Report Praises Improvements in Children’s Services
Inspectors have welcomed significant improvements in services for Stirling’s children and young people.
A number of concerns were raised following an inspection by the Care Inspectorate in 2014, centring on coordination of services to support families in difficulty at an early stage and weaknesses in assessment and planning.
Following a return visit, however, inspectors have now confirmed that progress is being made in all areas, with partners delivering services in the Stirling Community Planning Partnership area responding positively to the call for improvement.
The inspection looked at a range of services for children and young people including social services, education, health, police and the third sector concluding that risk assessment was stronger and children’s plans were of better quality and being reviewed more regularly.
They also found that staff in different services were working more closely together to identify families in need of help and offering that help at an early stage.
Governance and accountability for public protection had also improved they said.
Overall they concluded that partners had taken the findings of last year’s inspection very seriously and that the changes made since then were already beginning to show an improved experience for children, young people and families.
Convener of Stirling Council’s Social Care and Health Committee, Councillor Christine Simpson, said: “We very much welcome this latest inspection and the fact that it shows significant improvements have been made.
“We want nothing but the very best for all our children, young people and families and this report is a useful benchmarker, showing that we are now moving in the right direction.
“All partners are working closely together to ensure that this process of improvement continues.”

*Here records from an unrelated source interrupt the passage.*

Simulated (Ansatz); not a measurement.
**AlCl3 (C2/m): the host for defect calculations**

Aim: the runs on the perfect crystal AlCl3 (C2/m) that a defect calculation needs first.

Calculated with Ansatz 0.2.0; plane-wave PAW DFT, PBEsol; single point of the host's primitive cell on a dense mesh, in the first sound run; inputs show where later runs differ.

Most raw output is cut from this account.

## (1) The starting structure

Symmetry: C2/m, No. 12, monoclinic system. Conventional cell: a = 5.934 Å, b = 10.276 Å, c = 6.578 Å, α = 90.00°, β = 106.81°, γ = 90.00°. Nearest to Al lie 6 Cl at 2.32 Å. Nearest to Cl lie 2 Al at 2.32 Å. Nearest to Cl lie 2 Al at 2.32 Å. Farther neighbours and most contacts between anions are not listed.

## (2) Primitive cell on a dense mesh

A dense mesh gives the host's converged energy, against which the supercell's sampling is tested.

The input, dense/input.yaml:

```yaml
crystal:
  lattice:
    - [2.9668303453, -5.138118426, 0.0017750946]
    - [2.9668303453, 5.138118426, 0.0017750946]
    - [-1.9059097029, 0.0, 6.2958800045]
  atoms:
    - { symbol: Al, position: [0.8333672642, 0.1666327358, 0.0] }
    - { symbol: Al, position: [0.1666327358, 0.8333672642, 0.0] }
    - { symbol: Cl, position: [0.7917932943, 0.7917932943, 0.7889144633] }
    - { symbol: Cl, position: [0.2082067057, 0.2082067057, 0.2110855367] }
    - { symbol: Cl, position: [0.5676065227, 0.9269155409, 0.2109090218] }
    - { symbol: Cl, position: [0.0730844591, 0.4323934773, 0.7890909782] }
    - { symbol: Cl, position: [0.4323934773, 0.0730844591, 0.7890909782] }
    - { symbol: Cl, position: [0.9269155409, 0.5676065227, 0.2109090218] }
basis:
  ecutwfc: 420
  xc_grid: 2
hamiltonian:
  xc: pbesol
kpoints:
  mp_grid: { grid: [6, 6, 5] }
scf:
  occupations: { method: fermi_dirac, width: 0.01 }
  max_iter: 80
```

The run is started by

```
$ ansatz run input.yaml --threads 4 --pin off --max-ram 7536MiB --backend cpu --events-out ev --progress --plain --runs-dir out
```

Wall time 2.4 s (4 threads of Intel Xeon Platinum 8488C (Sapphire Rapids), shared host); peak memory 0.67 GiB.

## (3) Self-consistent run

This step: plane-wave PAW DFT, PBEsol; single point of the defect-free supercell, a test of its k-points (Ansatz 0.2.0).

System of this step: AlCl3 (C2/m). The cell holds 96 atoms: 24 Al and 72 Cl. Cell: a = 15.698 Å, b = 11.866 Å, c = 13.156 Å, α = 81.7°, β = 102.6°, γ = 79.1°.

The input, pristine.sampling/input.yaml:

NHS Forth Valley’s Director of Nursing, Professor Angela Wallace said: “The findings are extremely encouraging and reflect the hard work and commitment which has been made to raise the profile of children’s services across the NHS.
“Partners are working more closely together and the report highlights a number of positive changes relating to health which include a planned increase in the number of health visitors.
“Inspectors also noted the success of a project between health visitors, addiction staff and police to ensure early help was available to children and their families.
“It is important that the current pace of improvements continue to provide the best outcomes for our children and young people.”